In-House Paradox

By Ted Dieck | Employers Intelligence - Search | Mar 26, 2024

Despite a shrinking workforce and increased demand, many employers are moving their recruiting efforts in-house.  Some even exclude outside contributors, literally attempting to go it alone.

It’s an odd decision.  Typically, fewer resources would mean lower quality and higher costs.  How’s that working out?

Does an employer really save money by bringing its recruiting efforts in-house?

And what about quality?  In-house recruiters usually won’t reach the strongest Candidates.  What does that cost?

Nobody Knows Everybody

There are a few simple reasons recruiting shouldn’t be done exclusively in-house…

The world-famous Post and Pray strategy will only get you so far.

And reaching out to “passive Candidates” is difficult for corporate recruiters.
(Apparently, poaching your neighbor’s employees is still considered bad behavior.)

Sooner or later, every in-house recruiting effort will come up short.
Search partners remain the backstop for serious work.

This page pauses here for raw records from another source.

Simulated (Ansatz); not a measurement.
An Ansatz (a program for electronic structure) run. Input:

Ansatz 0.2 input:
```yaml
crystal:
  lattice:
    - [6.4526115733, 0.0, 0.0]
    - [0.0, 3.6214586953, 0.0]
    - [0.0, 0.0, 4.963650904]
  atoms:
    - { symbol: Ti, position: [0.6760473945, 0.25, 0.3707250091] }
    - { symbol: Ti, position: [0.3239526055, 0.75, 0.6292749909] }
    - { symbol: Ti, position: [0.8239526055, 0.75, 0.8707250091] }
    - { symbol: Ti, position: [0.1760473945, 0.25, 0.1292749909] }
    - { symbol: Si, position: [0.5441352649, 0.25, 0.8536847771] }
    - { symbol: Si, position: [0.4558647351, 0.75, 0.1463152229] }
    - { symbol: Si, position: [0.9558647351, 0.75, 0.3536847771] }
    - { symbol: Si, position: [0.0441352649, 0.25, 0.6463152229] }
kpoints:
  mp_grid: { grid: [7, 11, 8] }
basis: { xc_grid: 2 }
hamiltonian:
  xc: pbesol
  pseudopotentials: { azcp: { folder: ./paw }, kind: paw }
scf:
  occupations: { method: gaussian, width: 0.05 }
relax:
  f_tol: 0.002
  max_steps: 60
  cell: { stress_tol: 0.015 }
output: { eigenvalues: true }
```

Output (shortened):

A Core Recruiting Principle  

Here’s a recruiting principle that will serve us twice…

1) The better Candidates —the really high performers— probably aren’t looking for work.
They’re already employed.

So, simply posting a job opportunity isn’t going to generate a conversation with the best of the best.

2) In the same way, it’s unlikely that high performing recruiters are looking for work.
Brace yourself…  The kind of recruiter who would apply for your in-house position might not be a high performer.

Net result…
If the top recruiters are busy working the top talent;
then your home grown, in-house efforts will be stuck with the left overs.

Can you afford that?

Costs vs Results

When the Buyer becomes its own Supplier, it’s easy to misunderstand the costs.

On the Supply side…
All productive recruiters have similar costs.
And yet, we clearly get different results.

That’s interesting.

On the Buy side, employers hope to…

  • get acceptable results
  • and pay less.

OK.  Good to have a goal.

But it seems more like an attitude than a strategy.
And that attitude carries costs of its own.

Hidden In-House Costs

Let’s recall the original point of the searches…

Adding employees was supposed to increase production and grow revenue and profits.

Lowering the priority of searches, as a cost-cutting measure, suggests that some searches will be slow to fill.

Question: When a position goes unfilled, what’s the cost?
Answer: The lost revenue and profits.

The Cost Of Good Enough

Slipping “good enough” employees into the mix, just to keep things going is an eternal temptation.

The justification for “good enough” Candidates is, “That’s all that was available.”

The downside of weak Candidates is well documented.

Bottom Line

In-house recruiting strategies are intended to save money.
For normal searches, that might be possible.

There are visible penalties for completely ignoring outside contributions.

Recommended: For the tougher fills, enlist an outside search partner.
Use exclusive assignments for best service.